Five key factors
James Dall looks at where Sunday's potentially decisive encounter between Premier League title rivals Manchester United and Chelsea could be won and lost.
By James Dall
Last Updated: 06/05/11 12:09pm
The selection or omission of Torres
There has been much talk of this, and no wonder why, amid rumours Chelsea manager Carlo Ancelotti is obligated by owner Roman Abramovich to select January acquisition Fernando Torres - a catch-22 situation for the Italian? The floodgates have so far failed to open for the £50million signing from Liverpool after 63 minutes against Tottenham Hotspur produced no second goal following the breaking of Torres' goalscoring duck versus West Ham. Common consensus seems to be that the Blues will have a stronger chance of victory at Old Trafford should they start with Didier Drogba in a solo striking role. In seasons gone by, Torres has given United's backline a rough ride, but in five appearances, for both Chelsea and Liverpool, versus the Red Devils this season the Spain international has failed to score. Drogba, meanwhile, netted in defeat after coming off the bench at United in the Champions League last month.
The centre of the park
Yes, you knew this already, but nonetheless this matter of the game being won and lost in midfield needs to be explored further. United's slump last weekend at Arsenal that blew open the title race largely hinged on their failings in the midfield battle. The partnership of Michael Carrick and Anderson proved a weak one as a youthful Gunners trio marshalled this area. Indeed, a view of that game's post-match statistics reveals the visitors lost out to their North London hosts on possession, passing success, number of passes made and territorial advantage. It is anticipated that Ryan Giggs will return to the starting line-up, the Welshman hoping to have a similar impact as he did in the two recent Champions League meetings. For Chelsea, meanwhile, the importance of their holding man cannot be underestimated as John Obi Mikel aims to replicate Arsenal midfielder Alex Song's successful job last weekend of nullifying the threat of Wayne Rooney.
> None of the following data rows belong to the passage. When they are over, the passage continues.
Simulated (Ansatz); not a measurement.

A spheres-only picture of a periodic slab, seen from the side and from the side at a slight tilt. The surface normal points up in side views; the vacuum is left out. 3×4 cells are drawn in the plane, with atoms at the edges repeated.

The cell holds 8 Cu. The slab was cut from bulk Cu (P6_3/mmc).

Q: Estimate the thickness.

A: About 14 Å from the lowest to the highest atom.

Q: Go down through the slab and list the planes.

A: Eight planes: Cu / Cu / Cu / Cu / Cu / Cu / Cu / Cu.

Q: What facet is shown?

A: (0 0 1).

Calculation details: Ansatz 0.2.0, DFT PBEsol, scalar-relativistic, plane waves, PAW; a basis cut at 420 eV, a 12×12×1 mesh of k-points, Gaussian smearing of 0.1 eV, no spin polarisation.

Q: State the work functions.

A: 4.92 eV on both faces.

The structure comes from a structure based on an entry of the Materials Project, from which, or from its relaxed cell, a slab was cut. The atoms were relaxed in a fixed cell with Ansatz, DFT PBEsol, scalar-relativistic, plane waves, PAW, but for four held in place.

The Old Trafford influence
United's home record this campaign has been near perfection. Indeed, Sir Alex Ferguson's men have dropped just two points on their own turf in the league this season. An even more eye-watering statistic is that no opposition player has scored a first-half goal at Old Trafford in the Premier League since Joe Cole did in this fixture last April - good heavens. So good has the table-toppers' points return been at home this term that two wins from their remaining matches at Old Trafford would match the record haul of 55 points set by none other than Jose Mourinho as Chelsea manager in the 2005/06 season.
The psychological factor
"The results against them in the Champions League were very good. I think that gives us the psychological advantage," said Nani. Yes, while Chelsea have strung a run together of five successive league triumphs, their two European stutters versus their rivals United have deflated that swelling balloon of confidence. However, it is a rare thing for United's own mental strength to be under scrutiny. Chelsea will take great heart from the previously-thought-impossible scenario that they are even in this position come May. Chelsea had fallen back to fifth and nine points behind the Red Devils, only for a combination of their resurgence and an unusual United wobble to present them with an opportunity of going top on goal difference with two matches to play. Now, talk of a Newcastle United-esque capitulation is making the pages in newspapers. On record, the Red Devils boast the highest May points return in the Premier League, but, despite Giggs stating: "We have not thought about losing a big lead", one cannot help but feel that a peculiar emotion for a United player called 'doubt' must lurk in the depths of players' minds.
The man in black
Let us talk facts: referee Howard Webb has awarded penalties to United in three of the last four competitive games he has officiated at Old Trafford. Also, Ferguson's charges have won the last seven Premier League matches at the Theatre of Dreams that Webb has officiated. Now the conjecture: Ferguson has wasted little time in ramping up the pressure on Webb ahead of Sunday's showdown. He claims that Chelsea benefited from "great decisions" in their 2-1 victory over Tottenham at Stamford Bridge last weekend. Yet, pressure is on all referees' shoulders this weekend, not just Webb's, following a number of controversial decisions in the previous round of Premier League fixtures. That said, Ryan Babel's Tweeted mock-up of Webb dressed in a Red Devils shirt remains burnt into one's memory.